Saturday, December 05, 2009

1911's: I've had enough.

I went to an IDPA Classifier match today, intending to get classified with my 1911 in the CDP division. I had my bro Jay ship it out to me (there wasn't enough room in the truck to bring everything here, so it was staying in his safe for a while) for the purpose of competing with it.

I attempted to compete with it today, and shot well with it. The problem is that the dang thing wouldn't run consistently. I had at least four failures to go into battery, and all those malfunctions caused me to take too much time to classify.

Chances are it needs new springs, and perhaps some new magazines. But that's the problem with a hundred year old design. Get a Glock and shoot the recoil spring to death in it, and it'll still run. That'll be true of several new gun designs: they're just engineered from the ground up to have fewer parts and to run with minimal maintenance. That's definitely not the 1911.

The 1911 still has some characteristics that are outstanding: they're typically very accurate guns that are easy to shoot well. A tuned single action trigger in one is an amazing thing. They're only an inch wide, so they're easy to conceal...although a steel 1911 is a heavy beast by the end of the day.

They have other downsides, too: they're magazine finicky, and as Ken Hackathorn has stated, they're "the king of feedway stoppages". Add to that their limited magazine capacity, and I think I'm pretty much done with the 1911. The upside isn't outweighing the downside. I'm beginning the process of considering what to do with the gun. It may end up traded or sold for an MnP .45 or perhaps a Glock 21 or 30. I miss my old 30.


DirtCrashr said...

Heh - that should get you some blog hits! :-)
Mine needs new sights. I figured out the right magazines.

trajectory said...

Despite the 100 year old design and too many parts I haven't had problems with my 4. Then again I'm not into shooting competitions.

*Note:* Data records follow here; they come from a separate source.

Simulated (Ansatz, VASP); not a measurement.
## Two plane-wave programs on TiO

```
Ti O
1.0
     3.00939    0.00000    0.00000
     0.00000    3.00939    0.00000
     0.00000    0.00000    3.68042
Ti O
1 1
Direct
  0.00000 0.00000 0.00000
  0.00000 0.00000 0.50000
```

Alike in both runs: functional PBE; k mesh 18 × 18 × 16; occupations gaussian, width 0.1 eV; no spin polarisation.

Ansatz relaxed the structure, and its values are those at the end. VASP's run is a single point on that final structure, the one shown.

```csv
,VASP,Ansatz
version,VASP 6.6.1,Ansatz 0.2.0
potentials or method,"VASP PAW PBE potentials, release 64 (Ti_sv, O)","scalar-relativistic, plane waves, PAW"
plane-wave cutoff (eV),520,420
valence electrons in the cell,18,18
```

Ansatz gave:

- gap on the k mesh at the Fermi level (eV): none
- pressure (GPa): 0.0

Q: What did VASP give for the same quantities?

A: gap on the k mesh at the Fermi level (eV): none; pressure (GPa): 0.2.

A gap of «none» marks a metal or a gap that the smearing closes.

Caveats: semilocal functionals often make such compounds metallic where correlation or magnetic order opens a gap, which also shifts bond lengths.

Unfortunately those of us with small hands are stuck with old designed pistols. On a 1911 I have to drop in a short trigger and install thin grips before they fit. With the Hi-Power I have to remove the magazine disconnect and block back the trigger.

So far the only modern design that I can shoot one handed is the Kahr.

Haji said...

My friend Matt E., who's a tremendous shooter and has been mentioned elsewhere on this blog, had his Wilson CQB at the range yesterday. His guns have generally been very reliable for 1911's, but take a guess at what didn't work yesterday? Same problem mine have been plagued with lately: didn't want to return to battery. That's probably a magazine issue. Oddly, neither my MnP or my Glock exhibited that trait.

My hands are pretty large, so I guess I don't realize how hard it is to find guns for small hands. I have the opposite problem: finding a gun big enough to be able to manipulate it while not being too big to carry. Get your hands on a new Gen 4 Glock next year and see if that works for you. Like many newer designs, they'll have interchangeable back straps.

trajectory said...

Any of the interchangable back strap designs that I've seen to date don't really address the problem I have. When gripped correctly, I still can't reach the trigger. They change the angle and palm swell, but not the trigger reach.

I own a Kahr PM9 that I just barely reach. Thin, single stack with a shorter trigger reach than most.

All others that I've handled I can't get my finger in front of the trigger unless I cheat the grip significantly. I can fire them, but 2 handed only.

BTW, the 1911 modifications mentioned just barely get me there.

Haji said...

So YOU'RE the guy from the Burger King commercials!

ASM826 said...

I shoot USPSA with a 1911. I even use cast lead bullets in my reloads. I have had 1 jam in the last year.

You need a 1911 gunsmith, but if you're committed to going back to the Glock, ummm, whaddya want for that 1911?


Haji said...

I want $2500 each. I'm not gonna get rid of either of them.